I once posted this, and feel like repeating it here, for the sake of LG vs LP comparison

SawTroll said:
Kick back reducing chain.... is a more proper term than "safety chain", as no saw chain is really safe.

Just remember that the are some principally different types of such chain out there:

1) The chain with tripple-hump or just one large one, on the tie straps between cutters. These are the ones that really suck, slowing down cutting in general, and making bore cutting next to impossible.
Stihl RM2, PM1 and Oregon SL, VG belongs to this category.

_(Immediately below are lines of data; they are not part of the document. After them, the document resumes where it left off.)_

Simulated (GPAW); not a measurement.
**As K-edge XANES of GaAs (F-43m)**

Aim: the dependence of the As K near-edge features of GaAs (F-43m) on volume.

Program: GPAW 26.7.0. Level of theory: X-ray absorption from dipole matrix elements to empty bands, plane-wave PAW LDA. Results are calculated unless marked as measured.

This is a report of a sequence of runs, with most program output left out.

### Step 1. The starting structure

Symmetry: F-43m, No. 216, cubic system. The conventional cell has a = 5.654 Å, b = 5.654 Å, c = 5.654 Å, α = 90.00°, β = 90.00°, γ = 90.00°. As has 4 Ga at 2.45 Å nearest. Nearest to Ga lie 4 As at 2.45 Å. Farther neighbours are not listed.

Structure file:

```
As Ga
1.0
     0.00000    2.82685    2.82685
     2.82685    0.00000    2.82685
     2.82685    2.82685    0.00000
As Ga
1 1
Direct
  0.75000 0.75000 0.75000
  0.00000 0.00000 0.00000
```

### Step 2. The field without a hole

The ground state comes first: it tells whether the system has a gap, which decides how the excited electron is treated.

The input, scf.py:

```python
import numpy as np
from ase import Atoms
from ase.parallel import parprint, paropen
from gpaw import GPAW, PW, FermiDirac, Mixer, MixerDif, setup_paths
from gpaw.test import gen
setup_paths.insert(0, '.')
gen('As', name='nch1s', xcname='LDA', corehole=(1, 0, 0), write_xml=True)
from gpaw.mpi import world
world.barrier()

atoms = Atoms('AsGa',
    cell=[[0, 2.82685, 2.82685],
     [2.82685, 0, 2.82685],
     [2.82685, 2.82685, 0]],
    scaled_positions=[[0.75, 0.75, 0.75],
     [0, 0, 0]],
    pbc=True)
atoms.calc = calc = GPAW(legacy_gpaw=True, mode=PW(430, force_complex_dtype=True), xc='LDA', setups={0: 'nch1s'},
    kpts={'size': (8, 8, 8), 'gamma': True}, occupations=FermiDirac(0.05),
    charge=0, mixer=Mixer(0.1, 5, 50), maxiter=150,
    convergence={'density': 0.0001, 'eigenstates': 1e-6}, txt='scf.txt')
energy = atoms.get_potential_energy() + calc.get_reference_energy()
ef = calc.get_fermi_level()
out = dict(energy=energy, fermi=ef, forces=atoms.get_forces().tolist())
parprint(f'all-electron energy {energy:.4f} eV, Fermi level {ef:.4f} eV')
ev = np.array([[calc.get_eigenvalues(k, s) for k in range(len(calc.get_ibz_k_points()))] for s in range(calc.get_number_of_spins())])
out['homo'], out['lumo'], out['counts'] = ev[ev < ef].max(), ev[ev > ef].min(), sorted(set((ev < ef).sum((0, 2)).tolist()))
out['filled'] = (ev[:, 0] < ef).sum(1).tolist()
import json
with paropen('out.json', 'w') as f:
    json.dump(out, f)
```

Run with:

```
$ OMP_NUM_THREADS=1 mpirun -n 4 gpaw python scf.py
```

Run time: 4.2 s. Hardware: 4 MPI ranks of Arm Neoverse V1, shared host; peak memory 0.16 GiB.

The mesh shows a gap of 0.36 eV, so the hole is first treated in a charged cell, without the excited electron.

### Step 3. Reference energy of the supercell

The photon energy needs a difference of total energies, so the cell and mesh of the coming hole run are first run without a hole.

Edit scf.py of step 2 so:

2) Chain with a small ramp on the driver, directly in front of a narrow (not "bullet-shaped" like on Stihl RS/RSC and Oregon LG) raker.
The combined size of the raker and ramp is not much larger than the raker alone on the RS/LG, and I think you would be hard pressed to notice any slower cutting - maybe there will be a small difference in very long cuts.
Some even say that these chain perform better than LG/RS for bore cutting.
Oregon LP/BP/VP (++), and Stihl RSC3 belongs to this category.

Carton/Woodsmanpro also have variants of both types, but I suspect that the ramp on their "category 2" chain may be a bit larger than on the Oregon variants.

Edit; Both the rakers and the ramps are much larger on the RSC3/RS3
and the Carlton version, and they are "green Chain, unlike the LP/LPX.

c3) The somewhat bullet shaped rakers on chain like Stihl RS/RSC/RM/RMC and Oregon LG etc were also originally conceived as a kick-back reducing feature - at least according to Oregon.

4) The most kick-back aggressive chain are those with only a narrow raker, and no bumps or ramps, like Stihl RSK.

In addition we have oddballs like the Oregon Vanguard (V), and I am sure there is more.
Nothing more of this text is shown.